People Places & Racing News


Below are some of the key racing moments from 2007 as determined by National Speed Sport News.  

After 33 years, the International Race of Champions went out of business after a title sponsor did not materialize. By the end of the year, the cars had been sold and the final chapter in the glorious history of the series that pitted the world’s best drivers in identically prepared cars, was over. Tony Stewart, who won the 2006 title, will go down in history as the final IROC champion.

The McLaren Formula One team was fined a record $100 million for its part in a spying scandal, which saw it receive proprietary information regarding Ferrari’s Formula One car.

While Sebastien Bourdais earned his fourth straight Champ Car World Series title, the series had more than its share of hardships during the 2007 season. Months before the season began, Ford withdrew its support of the series and then races in Korea and China and on the streets of Denver and Phoenix were canceled.

NASCAR Nextel Cup Series veteran Ricky Rudd, longtime Indy car racer Michael Andretti and five-time NHRA drag-racing champion Kenny Bernstein all decided to retire for the second time, but don’t be surprised if any or all of the trio of drivers is behind the wheel again before 2008 is over.

Racing legend Mario Andretti made an attempt to broker an open-wheel summit with representatives from the Indy Racing League and the Champ Car World Series, but the talks broke off before they started, leaving little hope that the two series will ever unite. If Mario Andretti can’t make it happen, who can?

The NASCAR Nextel Cup Series will be retitled the NASCAR Sprint Cup Series in 2008 thanks to the 2006 merger of Nextel and Sprint. As well, Busch is gone after 25 seasons sponsoring the Busch Series, and Nationwide will debut as sponsor of NASCAR’s junior circuit, now known as the Nationwide Series, in February. Finally, 2008 will be Craftsman’s final year sponsoring NASCAR’s Truck Series. The sanctioning body is currently courting replacements for the Sears-owned tool manufacturer.

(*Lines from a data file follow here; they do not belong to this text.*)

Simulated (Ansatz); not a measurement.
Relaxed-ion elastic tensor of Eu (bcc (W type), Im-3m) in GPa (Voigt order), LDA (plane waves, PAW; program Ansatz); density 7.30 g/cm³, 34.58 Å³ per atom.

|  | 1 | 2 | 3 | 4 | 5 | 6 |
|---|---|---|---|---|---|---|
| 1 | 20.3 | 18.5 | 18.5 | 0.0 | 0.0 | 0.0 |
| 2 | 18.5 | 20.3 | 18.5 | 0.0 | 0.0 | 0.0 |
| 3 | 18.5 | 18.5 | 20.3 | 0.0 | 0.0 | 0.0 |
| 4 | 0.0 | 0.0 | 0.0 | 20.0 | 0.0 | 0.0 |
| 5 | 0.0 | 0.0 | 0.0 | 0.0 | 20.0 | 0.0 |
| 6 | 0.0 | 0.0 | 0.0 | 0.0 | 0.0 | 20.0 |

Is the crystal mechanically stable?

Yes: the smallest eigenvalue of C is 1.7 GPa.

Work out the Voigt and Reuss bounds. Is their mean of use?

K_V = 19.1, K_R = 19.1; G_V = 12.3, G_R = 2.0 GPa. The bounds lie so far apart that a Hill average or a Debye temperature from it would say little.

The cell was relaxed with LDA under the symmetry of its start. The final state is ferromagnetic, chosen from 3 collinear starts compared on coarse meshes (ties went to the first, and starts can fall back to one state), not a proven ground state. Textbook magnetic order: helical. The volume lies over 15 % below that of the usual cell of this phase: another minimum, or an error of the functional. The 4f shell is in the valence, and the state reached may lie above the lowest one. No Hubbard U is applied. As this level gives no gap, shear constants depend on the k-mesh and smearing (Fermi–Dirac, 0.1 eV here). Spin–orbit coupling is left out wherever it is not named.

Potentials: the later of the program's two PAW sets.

A trio of Indy 500 winners will be migrating to stock-car country in 2008. Defending Indy winner Dario Franchitti will join another former Indy winner, Juan Pablo Montoya, with Chip Ganassi Racing with Felix Sabates, while 1995 500 champ Jacques Villeneuve will race for Bill Davis Racing, and 2006 Borg-Warner trophy winner Sam Hornish Jr. shifts from the Penske Racing Indy car team to the Penske Racing NASCAR operation.

Toyota’s first season in the NASCAR Nextel Cup Series was a struggle. It did not win a race and Dave Blaney was the only Toyota driver to finish in the top 35 in points. The Toyota effort will be bolstered by the addition of the Joe Gibbs Racing team and Hall of Fame Racing in 2008. Toyota won a pair of NASCAR Busch Series races, with Jason Leffler and David Reutimann each taking short-track triumphs.

With the costs of racing in the Nextel Cup Series getting higher and higher, several prominent teams found investment partners or merged with other operations. With a large investment by John Henry and the Fenway Sports Group, Roush Racing became Roush Fenway Racing. Montreal Canadiens owner George Gillett Jr. bought an interest in Evernham Motorsports, making it Gillett Evernham Motorsports. Ginn Racing ran out of money and merged its operation with Dale Earnhardt Inc., and Michael Waltrip Racing secured the financial support of investment banker Robert Kauffman. As well, Arizona Diamondbacks executives Jeff Moorad and Tom Garfinkel purchased a controlling interest in Hall of Fame Racing.